IBM Cloud Docs
Searching archive data by using the Data Engine service

Searching archive data by using the Data Engine service

You can use the Data Engine service to query IBM Cloud Activity Tracker (AT) archive files that are stored in an Object Storage (COS) bucket in your account. You can run queries from the IBM Cloud UI, or programmatically.

As of 28 March 2024 the IBM Log Analysis and IBM Cloud Activity Tracker services are deprecated and will no longer be supported as of 30 March 2025. Customers will need to migrate to IBM Cloud Logs, which replaces these two services, prior to 30 March 2025. IBM Cloud Logs will become generally available during the summer of 2024 in Frankfurt and Madrid with day-one support for EU-managed controls. The service will continue its worldwide multizone region (MZR) roll-out through 3Q2024.

IBM Cloud services integration scenario
Figure 1. IBM Cloud services integration scenario

Each IBM Cloud Activity Tracker instance has a service plan associated that indicates the number of days that you can query data through the web UI. To have access to the events after this period, you must enable archiving in the IBM Cloud Activity Tracker instance. When you enable archiving, you get an archive file hourly. This file contains information for that hour. Notice that UTC timestamps are used to determine which records are included in each file. The file name includes the ID of your IBM Cloud Activity Tracker instance and the date of the records that are included in the file.

To query the archive data in a file, you can use the Data Engine service. The service offers an SQL editor through the UI, and also programmatic options such as a REST API.

Use the Data Engine user interface (UI) to develop and test your queries, and the SQL Query REST API to automate them.

The Data Engine service provides a serverless, no-ETL solution to easily query data stored in Object Storage. Underneath, SQL Query uses Apache Spark SQL as its underlying query engine.

You can use the Data Engine to run SQL queries (that is, SELECT statements) to analyze, transform structured and semi-structured data, or clean up rectangular data. You cannot run actions such as CREATE, DELETE, INSERT, and UPDATE.

The Data Engine service can process input data that is read from CSV, JSON, ORC, Parquet, or AVRO files. The archive files from an IBM Cloud Activity Tracker instance contain data in JSON format.

Each query result can be written to a CSV, JSON, ORC, PARQUET, or AVRO file in a Object Storage instance of your choice.

When you query an IBM Cloud Activity Tracker archive file, you must convert the JSON formatted file into PARQUET format to be able to query the contents successfully.

Prerequisites

To be able to use the Data Engine service to query archived event files, check the following prerequites:

  • You must have access to a COS instance in your account.

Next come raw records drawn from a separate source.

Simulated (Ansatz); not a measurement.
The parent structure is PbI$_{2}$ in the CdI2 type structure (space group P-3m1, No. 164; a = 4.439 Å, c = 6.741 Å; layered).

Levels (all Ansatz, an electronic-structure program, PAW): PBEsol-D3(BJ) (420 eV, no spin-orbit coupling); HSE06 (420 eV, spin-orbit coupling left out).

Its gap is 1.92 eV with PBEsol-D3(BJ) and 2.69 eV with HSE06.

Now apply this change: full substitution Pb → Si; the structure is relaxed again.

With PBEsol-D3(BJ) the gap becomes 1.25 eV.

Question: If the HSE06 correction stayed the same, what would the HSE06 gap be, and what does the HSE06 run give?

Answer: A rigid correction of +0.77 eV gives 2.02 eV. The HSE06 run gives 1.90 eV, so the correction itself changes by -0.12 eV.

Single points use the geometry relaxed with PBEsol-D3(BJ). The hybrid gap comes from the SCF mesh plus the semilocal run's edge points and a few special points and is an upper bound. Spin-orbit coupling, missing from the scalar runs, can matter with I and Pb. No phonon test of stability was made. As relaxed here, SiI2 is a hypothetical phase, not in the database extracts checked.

    You must have access to a bucket that contains the IBM Cloud Activity Tracker archive files and a bucket to use to store results from your queries.

  • You must have an IBM Cloud Activity Tracker instance provisioned in your account that has archiving configured to a bucket in the COS instance in your account.

    Events are archived daily to a file in a COS bucket.

    Notice that if archiving is not configured, you must wait at least 24 hours before an archive file is available after archiving is configured.

  • You must have 1 or more archive files uploaded in the bucket.

  • You must have a policy on the COS service with at least platform role reader so that you can view data in the COS bucket where the archive files are uploaded.

  • You must have a policy on the COS instance with at least Writer access to at least one COS bucket so that result files (files containing output data) can be written there.

Step 1. Provisioning an Data Engine instance

To query archive files hosted in a COS bucket, you can use the Data Engine service.

You must provision the Data Engine service in the same account where the COS instance that manages the bucket with the archive files is available.

To provision an instance, see Create your Data Engine service instance.

Once you have Data Engine running on IBM Cloud, you can immediately start querying your data by using the Data Engine UI, or programmatically by using either the Data Engine REST API, or the Python ibmcloudsql library.

Step 2. Granting user permissions to run a query

To run queries with the SQL query service, a user needs a platform role and a service role. The following tables show the roles and actions that you can assign a user to run SQL queries:

Table 1. Platform roles
Platform actions Administrator Editor Operator Viewer
View details of the Data Engine service instance Checkmark icon Checkmark icon Checkmark icon Checkmark icon
Table 2. Service roles
Service actions Manager Writer Reader
Run an SQL query Checkmark icon Checkmark icon

Notice that users with the service role reader get an access error when they launch the SQL Query UI.

To manage access or assign new access for users by using IAM policies, you must be the account owner, administrator on all services in the account, or an administrator for the particular service or service instance.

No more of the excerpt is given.